On December 1, 2008 the Karasai district court Judge Shakirov informed the directors of the Krishna Society that the Karasai government had withdrawn its claim to invalidate the purpose of usage and demolition of the Temple and barn at the Krishna community in Kazakhstan.
From the beginning of the case, the Kazakh government failed to produce documentation requested by the court and the Krishna Society. Judge Shakirov expressed that he did not wish to rule on this case and openly requested the Karasai government to withdraw its case and establish an amicable settlement.
Independent observers from OSCE and the United Nations attended the hearings.
The Krishna Society now fears that the Kazakh government will develop a stronger case to complete the systematic destruction of the Krishna community in the Karasai District.
The directors of the Krishna Society met the deputy Hakim of Almaty province, S. Mukanov, and requested to use the land that they legally purchased in 2004.
Mukanov replied, "Three hundred percent we will never allow you to stay there. Developers have already made their plans for the area.” He suggested searching for 5 hectares of alternative land in the Iliysk district of Almaty province.
Since 2005, court procedures by the Kazakh government have resulted in the demolition of 26 homes of Hindu practitioners of the Krishna Society as well as the confiscation of the Society's 116 acre scenic property on the edge of Almaty city.
The property was transferred to the national land reserve for the purpose of resale without compensating the society.
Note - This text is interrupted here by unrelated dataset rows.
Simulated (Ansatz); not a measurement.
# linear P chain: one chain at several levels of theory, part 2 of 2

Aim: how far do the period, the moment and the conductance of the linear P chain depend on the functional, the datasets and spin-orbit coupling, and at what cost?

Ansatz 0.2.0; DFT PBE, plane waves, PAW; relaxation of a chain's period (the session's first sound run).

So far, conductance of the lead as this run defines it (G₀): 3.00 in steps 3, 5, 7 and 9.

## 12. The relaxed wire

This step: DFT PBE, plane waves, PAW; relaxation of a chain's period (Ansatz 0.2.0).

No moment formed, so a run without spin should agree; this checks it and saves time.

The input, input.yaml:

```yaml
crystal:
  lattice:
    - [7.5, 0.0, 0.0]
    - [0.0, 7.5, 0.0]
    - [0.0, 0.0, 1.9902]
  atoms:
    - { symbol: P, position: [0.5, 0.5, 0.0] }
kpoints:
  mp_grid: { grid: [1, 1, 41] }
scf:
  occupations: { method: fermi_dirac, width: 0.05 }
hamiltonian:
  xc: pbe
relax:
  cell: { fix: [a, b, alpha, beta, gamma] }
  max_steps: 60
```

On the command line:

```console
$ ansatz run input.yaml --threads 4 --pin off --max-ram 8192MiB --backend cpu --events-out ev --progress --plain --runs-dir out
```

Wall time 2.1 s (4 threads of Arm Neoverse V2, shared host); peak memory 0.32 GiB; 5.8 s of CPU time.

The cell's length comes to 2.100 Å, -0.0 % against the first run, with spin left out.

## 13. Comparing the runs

The Krishna Society is registered at the address of their Temple. The forced eviction of the Society from this property would most likely result in the loss of the legal registration of the Society.
The conflict surrounding the Krishna Society is an example of the Kazakh government's desire to uphold its commitments to OSCE standards of freedom of religion and belief in light of its OSCE Chairmanship in 2010.